When Kathleen and Blanche met ‘U2‘

The Ulster Folk & Transport Museum at Cultra, near Belfast, is home to the largest collection of locomotives, rolling stock and trams not just in Northern Ireland, but in the Emerald Isle as a whole. Gary Boyd-Hope looks at the core collection and its origins, without which preservation in Ireland would be considerably poorer.

IT WAS the poet William Blake who said: “Hindsight is a wonderful thing but foresight is better”, and where Irish railway preservation is concerned, the foresight of the old Belfast Corporation’s museum committee was the best there was!

For if it had not been for the efforts of the enlightened souls within the committee in the immediate post-Second World War years, the number of surviving ‘treasures’ from the railways and tramways on both sides of the border would present a far bleaker picture than it does today.

GNR(I) 2-4-2T No. 93, Londonderry Port & Harbour Commissioners 0-6-0 No. 1 and the mighty GSR 4-6-0 No. 800 Maedb line up around the turntable at the Ulster Folk & Transport Museum. Note the backdrop. ALL PHOTOS BY GARY BOYD-HOPE UNLESS STATED

Britain had been fortunate that the old London & North Eastern Railway had set aside locomotives for preservation in its York railway museum, which was subsequently inherited and developed by the British Transport Commission after Nationalisation.

Yet there was no similar provision across the Irish Sea. In Dublin the 1847-built Great Southern & Western Railway 2-2-2 No. 36 had managed to evade the cutter’s torch long after its 1874 withdrawal, but it really was an isolated example – and its tender did not survive.

The Republic of Ireland’s Transport Act 1944 led to the formation of a new unitary transport authority – Córas Iompair Éireann (CIÉ) – which came into being on January 1, 1945. It soon made its intentions clear with a programme of mass dieselisation, which would eradicate steam from the network by April 1963. Similarly, Northern Ireland’s transport network came under the control of the Ulster Transport Authority (UTA) in 1948, ultimately leading to a mass shrinkage of the province’s railway map owing to line closures and service withdrawals.

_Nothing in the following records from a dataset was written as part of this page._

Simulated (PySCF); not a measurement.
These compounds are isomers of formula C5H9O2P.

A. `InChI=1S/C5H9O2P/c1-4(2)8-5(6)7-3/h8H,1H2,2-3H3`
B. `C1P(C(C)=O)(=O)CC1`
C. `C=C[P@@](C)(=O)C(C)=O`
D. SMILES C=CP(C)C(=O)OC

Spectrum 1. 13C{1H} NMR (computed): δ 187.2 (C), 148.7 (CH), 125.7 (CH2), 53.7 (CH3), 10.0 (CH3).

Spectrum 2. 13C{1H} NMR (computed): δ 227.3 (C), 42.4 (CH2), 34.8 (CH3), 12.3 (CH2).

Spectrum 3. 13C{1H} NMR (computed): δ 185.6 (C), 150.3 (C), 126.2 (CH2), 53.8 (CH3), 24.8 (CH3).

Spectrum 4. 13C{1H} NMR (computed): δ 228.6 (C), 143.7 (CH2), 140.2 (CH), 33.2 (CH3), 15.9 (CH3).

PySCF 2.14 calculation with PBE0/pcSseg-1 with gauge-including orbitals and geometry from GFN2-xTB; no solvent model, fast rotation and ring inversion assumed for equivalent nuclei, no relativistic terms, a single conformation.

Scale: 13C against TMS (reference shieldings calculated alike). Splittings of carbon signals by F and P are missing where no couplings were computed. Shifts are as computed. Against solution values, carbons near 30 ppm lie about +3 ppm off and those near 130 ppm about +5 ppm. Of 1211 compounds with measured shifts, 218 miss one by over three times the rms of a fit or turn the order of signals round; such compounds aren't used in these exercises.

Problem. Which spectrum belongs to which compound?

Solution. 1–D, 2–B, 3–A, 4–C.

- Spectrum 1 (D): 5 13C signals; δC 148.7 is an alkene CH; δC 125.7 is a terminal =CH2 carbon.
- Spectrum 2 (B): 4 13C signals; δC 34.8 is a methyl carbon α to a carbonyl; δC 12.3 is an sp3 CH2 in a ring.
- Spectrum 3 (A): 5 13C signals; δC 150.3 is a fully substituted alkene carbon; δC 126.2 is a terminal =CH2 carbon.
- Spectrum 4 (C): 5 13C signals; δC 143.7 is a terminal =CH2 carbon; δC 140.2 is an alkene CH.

It was against this backdrop the Belfast Corporation, together with a few sympathetic railway officials and curators at Belfast Museum & Art Gallery, decided to take action. It was clear public transport in the north and south was to undergo substantial change, and it was agreed the corporation should keep representative examples from the past, particularly trams and railways. The fact the railway network in Ireland was mostly developed before the partition in 1922 made it logical to consider Ireland as a whole when thinking of railways, rather than just collect artefacts from Northern Ireland.